I was aghast, of course, and went on to explain to him that investing is dramatically different from gambling. While skill can be used in some games, gambling is heavily tied to luck. Sure, investors can get lucky sometimes but skill and homework are far more important.

I went on to explain five ways that Investing is NOT gambling:

The odds are actually in your favour

In a casino, the game with the best odds is typically Blackjack, where the house usually has an edge of one per cent or less. Craps has similar good odds, depending on the casino. But an edge is still edge: the casino will do better than you will, on average. With stocks, though, you have the edge. Stocks rise more than they fall, and over time even an average buy-and-hold investor should make money. There is a risk premium to equities, and this is your edge: Because stocks can be very volatile, you get paid to own them, through higher investment returns.

Research will overpower luck

Yes, there are some gambling games that require some skill. Bluffing in poker can make you a lot of money, if you are good at it. However, most games come down to luck. Even a great poker player is not likely to win without some nice cards now and again. Many games, such as roulette, are all luck. You can study prior numbers all you want, but the odds of hitting "your" numbers are still not going to change. Not so with investing: Proper research and due diligence makes it far more likely you will have successful investments. Sure, investors can get lucky as well, but research will give you that extra edge, and provide even more investment gains. Stock selection is not — and never should be — just flipping a coin and buying a random stock.

The longer you invest, the better you will do

Vegas doesn’t get all of its glitzy, fancy hotels by giving away more money than it takes in. With the odds favouring the casino, if you gamble long enough you are going to lose money. You might have some short-term winning streaks, but eventually the longer you play the more likely it is that you will end up short of cash. It is, simply, mathematics. But with the stock market, time is your absolute best friend. The longer you invest, the more likely you are to win. With markets at record highs, every single market index buyer who hasn’t sold has now made money. One can certainly never say every single tourist in Vegas has made money!

Stocks are not a zero-sum game

Generally, in most forms of gambling, if you "win", someone else "loses", whether it is another player, or the house. Only one player gets the pot in poker (well, sometimes it is a tie), and everyone else loses all their bets in that round. The house also might take a cut. But with stocks, true shareholder value can be created. Certainly, investors can "lose" when they sell a stock at a loss. But if a growing company sees its shares rise from $10 to $100, then true wealth has been created on a net basis. Despite some winners and losers along the way, the entire company is worth more than it was before. In Vegas, some will go home winners but most will go home empty-handed, which is completely different from a company generating long-term shareholder value through growth and competent reinvestment of profits.

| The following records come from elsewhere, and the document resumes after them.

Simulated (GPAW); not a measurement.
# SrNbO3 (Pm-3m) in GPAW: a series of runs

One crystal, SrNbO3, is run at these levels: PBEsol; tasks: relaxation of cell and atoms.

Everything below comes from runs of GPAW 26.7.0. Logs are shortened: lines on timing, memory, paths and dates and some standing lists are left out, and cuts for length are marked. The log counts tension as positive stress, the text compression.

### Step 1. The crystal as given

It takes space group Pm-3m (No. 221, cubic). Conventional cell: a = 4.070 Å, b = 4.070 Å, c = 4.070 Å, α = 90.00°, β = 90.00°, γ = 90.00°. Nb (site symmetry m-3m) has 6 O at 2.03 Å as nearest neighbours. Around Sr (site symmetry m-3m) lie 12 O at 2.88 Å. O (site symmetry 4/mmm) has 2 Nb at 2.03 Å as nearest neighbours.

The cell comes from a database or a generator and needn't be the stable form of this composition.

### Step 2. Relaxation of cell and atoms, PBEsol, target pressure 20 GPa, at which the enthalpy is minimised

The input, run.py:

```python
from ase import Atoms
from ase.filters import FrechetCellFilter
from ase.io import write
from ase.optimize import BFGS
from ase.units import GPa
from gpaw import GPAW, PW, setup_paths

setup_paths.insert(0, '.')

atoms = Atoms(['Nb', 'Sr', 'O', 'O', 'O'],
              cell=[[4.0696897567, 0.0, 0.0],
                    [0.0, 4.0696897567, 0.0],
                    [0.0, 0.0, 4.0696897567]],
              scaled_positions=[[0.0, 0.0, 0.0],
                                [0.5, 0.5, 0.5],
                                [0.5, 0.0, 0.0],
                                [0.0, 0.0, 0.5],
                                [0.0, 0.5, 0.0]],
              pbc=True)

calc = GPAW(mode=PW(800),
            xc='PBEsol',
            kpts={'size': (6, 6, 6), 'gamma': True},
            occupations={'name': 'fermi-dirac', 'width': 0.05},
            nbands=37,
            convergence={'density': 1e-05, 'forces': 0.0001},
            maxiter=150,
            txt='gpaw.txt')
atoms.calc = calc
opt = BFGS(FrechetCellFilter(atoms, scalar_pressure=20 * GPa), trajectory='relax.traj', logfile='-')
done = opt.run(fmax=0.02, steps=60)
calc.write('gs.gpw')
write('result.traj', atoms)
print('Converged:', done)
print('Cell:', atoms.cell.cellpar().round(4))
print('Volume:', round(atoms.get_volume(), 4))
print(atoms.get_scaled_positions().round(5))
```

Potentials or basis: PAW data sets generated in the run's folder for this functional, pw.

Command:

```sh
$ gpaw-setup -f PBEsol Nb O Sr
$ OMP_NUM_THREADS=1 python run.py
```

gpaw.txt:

Borrowing can be beneficial

When gamblers get themselves into trouble, it is almost always because they have borrowed money in order to keep on gambling. Because of the above-noted points, borrowing money essentially just puts you into a big hole a lot faster. Again, you could get lucky, but more likely you just get broke. Depending on the character of the people you are borrowing money from, you might just find yourself in a lot of trouble. But, borrowing to invest is different. For one, you can deduct investment interest from your taxes (try that with your gambling loans). But really, it is the prior points and time frame that matter. Over time, your investment returns are very likely to exceed your loan costs, and you will be wealthier than you would have been without borrowing money, unlike hiding from Louis the Loan Shark which is where you will likely be with your money borrowed to gamble with.

After our discussion, my son conceded that some of my points made some sense (a big win for a dad in a discussion with a teenager). I thought I had won this conversation. But then he said, “Thanks Dad, but professional gambler still sounds way cooler, so I will probably just keep saying that when my friends ask me what your job is.”